Jan Saenredam’s whale

saenredam.jpg

Still reading Moby Dick at a leisurely pace. After finishing Melville’s chapters on the representations of whales I thought I’d see if the pictures he most prefers are online anywhere. A vain search, as it turns out, but I did discover this splendid depiction, Stranded Sperm Whale, by Dutch artist Jan Saenredam (1565–1607).

On 19 December 1601, a sperm whale washed up near Beverwijk. Crowds of people came to see the sight. Among them Jan Saenredam, who made this print. He has depicted himself drawing on the left.

The description continues at the Rijksmuseum site from which this copy originates. Mr Peacay of BibliOdyssey has a very large copy on his Flickr pages which shows more of the fine detail. Melville is highly critical of poor depictions of whales but I suspect he would have liked this one. As well as the local colour and allegorical border elements, Saenredam faithfully renders his dead whale, even leaving space for the drooping scape of cetacean penis. In a similar, if more mundane manner, there’s this engraving by Jacob Matham.
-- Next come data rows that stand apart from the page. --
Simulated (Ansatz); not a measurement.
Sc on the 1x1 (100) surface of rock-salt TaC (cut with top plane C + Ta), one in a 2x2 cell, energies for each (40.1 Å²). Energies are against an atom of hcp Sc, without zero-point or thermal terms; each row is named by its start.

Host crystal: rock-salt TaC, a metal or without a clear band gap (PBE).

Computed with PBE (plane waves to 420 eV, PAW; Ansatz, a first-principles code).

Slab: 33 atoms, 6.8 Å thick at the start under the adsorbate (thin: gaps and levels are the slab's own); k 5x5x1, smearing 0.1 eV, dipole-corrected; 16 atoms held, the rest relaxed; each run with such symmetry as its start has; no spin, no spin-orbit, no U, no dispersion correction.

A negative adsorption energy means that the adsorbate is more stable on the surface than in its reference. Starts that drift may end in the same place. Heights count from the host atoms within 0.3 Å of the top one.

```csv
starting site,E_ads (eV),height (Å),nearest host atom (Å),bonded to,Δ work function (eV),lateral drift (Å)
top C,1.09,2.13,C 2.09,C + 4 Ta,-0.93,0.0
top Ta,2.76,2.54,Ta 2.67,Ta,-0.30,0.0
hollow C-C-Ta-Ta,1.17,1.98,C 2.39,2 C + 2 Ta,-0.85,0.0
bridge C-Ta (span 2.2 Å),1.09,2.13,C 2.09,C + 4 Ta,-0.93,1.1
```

Elsewhere on { feuilleton }
The etching and engraving archive

Previously on { feuilleton }
The Whale again
Rockwell Kent’s Moby Dick

4 thoughts on “Jan Saenredam’s whale”

  1. Is this the first incident of this illustration? I have an etching which may be from a later period, with largely similar details, which was used in the Time-Life Books series “The Seafarers”. In doing the research I found later several variations of the same scene: composition and details almost identical, with variations for period styles.
    In the version I have more activity is shown in detail (e.g. there are men taking the measure of the wale’s penis) and the composition is even more horizontal.

  2. Hi David. There are several engravings of stranded whales by different artists. Wikimedia Commons has one I linked to above by Jacob Matham which sounds like it might be your illustration. In any case it also features a man measuring the whale’s prodigious organ.